Canterbury Woe

Canterbury Woe January 12, 2016

Some of you may have heard, perhaps even from me, that the Primates of the Anglican Communion are meeting this week. What is a primate, you ask? Well, it’s not, to employ an old and tired joke, a monkey, no matter how much any of them may act like one. No, it’s the main head of the church, the overseer, if you wanted to get all biblical about it.

And what is the Anglican Communion? Well, you might think of it as a vibrant global movement of Christianity in the Anglican flavor, or a spiritually dilapidated, irrelevant grouping of people who can’t remember why they came into the church building, depending on where you’re standing.

All of these overseers of this very diverse church, for lack of a better word, are meeting together in Canterbury this week, to talk about their troubles and their differences, to say morning and evening prayer, to drink tea, and to have some photographs taken. And our overseer, our archbishop, which is what we call him, is there also, along with other faithful believing primates from around the world, and of course, the very Archbishop of Canterbury himself, who likes to self identify as an evangelical.

You might guess that I am exceeding ambivalent about this meeting, and what is hoped to come forth from its hallowed, and probably cozy, meeting rooms. I’ve been around the block in the Anglican world. An Anglican of Anglicans, as to the prayer book, able to rattle off whole sections by heart, as to the politics and the minutia, terribly well informed, I have been known even to pray for the whole mess.

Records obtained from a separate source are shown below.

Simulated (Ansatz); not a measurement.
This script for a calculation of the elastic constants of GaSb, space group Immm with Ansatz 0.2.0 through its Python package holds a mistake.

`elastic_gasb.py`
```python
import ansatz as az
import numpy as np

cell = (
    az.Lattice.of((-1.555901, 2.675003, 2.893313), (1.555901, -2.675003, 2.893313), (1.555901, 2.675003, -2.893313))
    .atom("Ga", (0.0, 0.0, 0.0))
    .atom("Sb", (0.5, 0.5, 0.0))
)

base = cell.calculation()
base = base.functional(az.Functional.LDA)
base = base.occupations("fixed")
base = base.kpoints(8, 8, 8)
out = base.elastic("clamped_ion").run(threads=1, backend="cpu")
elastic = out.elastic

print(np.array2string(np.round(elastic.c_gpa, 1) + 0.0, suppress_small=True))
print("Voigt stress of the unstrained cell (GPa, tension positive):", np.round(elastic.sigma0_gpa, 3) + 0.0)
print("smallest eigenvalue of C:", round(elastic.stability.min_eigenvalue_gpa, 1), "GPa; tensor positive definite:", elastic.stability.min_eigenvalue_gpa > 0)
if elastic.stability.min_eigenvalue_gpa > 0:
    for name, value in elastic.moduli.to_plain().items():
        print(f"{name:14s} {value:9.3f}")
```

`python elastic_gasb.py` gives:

But I am weary. I am terribly weary. I stand here, in the frozen northeast, surrounded by people who can’t even say the word ‘Anglican’. Is that like ‘Angel’? Angelican? Maybe? And, is that like a Christian church? Or, what is that? My charismatic neighbor across the street, who is himself a pastor, assuming us, of course, not to be recognizably Christian, was shocked to hear we believe in Jesus, in the bible even. “Really?” he kept saying, “I had no idea.” As I look at my neighbors and friends, at my wider community, I know in my soul that the Anglican thing isn’t the essential part. Running around making sure we have acolytes, fussing over the bulletin to make sure we have the correct collect, reminding the altar guild to change the altar hangings because we’re up on a new season, all of these activities of mine are nice, but they are not essential. They are not the gospel.

And if we don’t bother about the gospel in its most essential articulation, if we, in other words, don’t preach the Word, all the other stuff that we’re doing is pointless. The quiet ordering of our common life, the beauty of our common prayer, the work that we do in the world, all of that are effects of the gospel. They are not the point, but are rather the outflow of the rightly preached, properly understood, and therefore trusted saving news of Jesus.

But my ability to articulate the saving news of Jesus is tragically undermined when the higher ups fall into that confused place. Peace and unity are Christian Essentials, they cry. We must meet together because Jesus prayed for his church to be one! Where true charity and love meet (altogether now) God Himself Is There. We will resolve our non essential differences by talking and chatting and being very kind.

Except that, as some have said over and over for the last decade, the differences that divide us are not non essential. How is a person to be saved? More importantly, does anyone need saving? That is the question that the Anglican world has not been able to come to grips with. Tragically, I am of the mind that the human person, every single one of them in fact, is very far gone, is like a sheep who has gone astray, who can’t find her, or even his, way back, is needing to be rescued. I know this because the scriptures themselves say it. And I have taken the trouble to read and understand those same scriptures. I have discovered that they can be known, that they are reliable and true, and that Jesus can’t be grasped apart from them. He himself is the savior, he desires that all should turn from the self and sin and repent. For the one who repents he is faithful to forgive.

But you can’t pry him away from the scripture and expect him to be the savior who saves you. You just can’t do that. If you pry Jesus out and reform him into something that is more suitable to yourself and the culture, any culture, you no longer have a Jesus who can save. That is the essential point. It’s always been the essential point. It hasn’t changed. It isn’t complicated. Meeting together all day long, if you don’t agree about that, isn’t going to bring unity of belief and purpose. It only continues to confuse.

And confusion abounds in every direction. Christianity of every brand and flavor is in chaos. Prominent pastors and teachers are every day inching up closer to that alluring, siren call of heresy. Ordinary people in the west largely believe they are going to heaven, because they are good, and God, whoever he is, and it doesn’t really matter, loves them. In the era of the BuzzFeed Christian, a clear, full throated proclamation of who Jesus is is of the essence.

And on that note, I will go and enjoin my spirit to God in prayer, that he will not only save the lost, but that he will also save and rescue his church.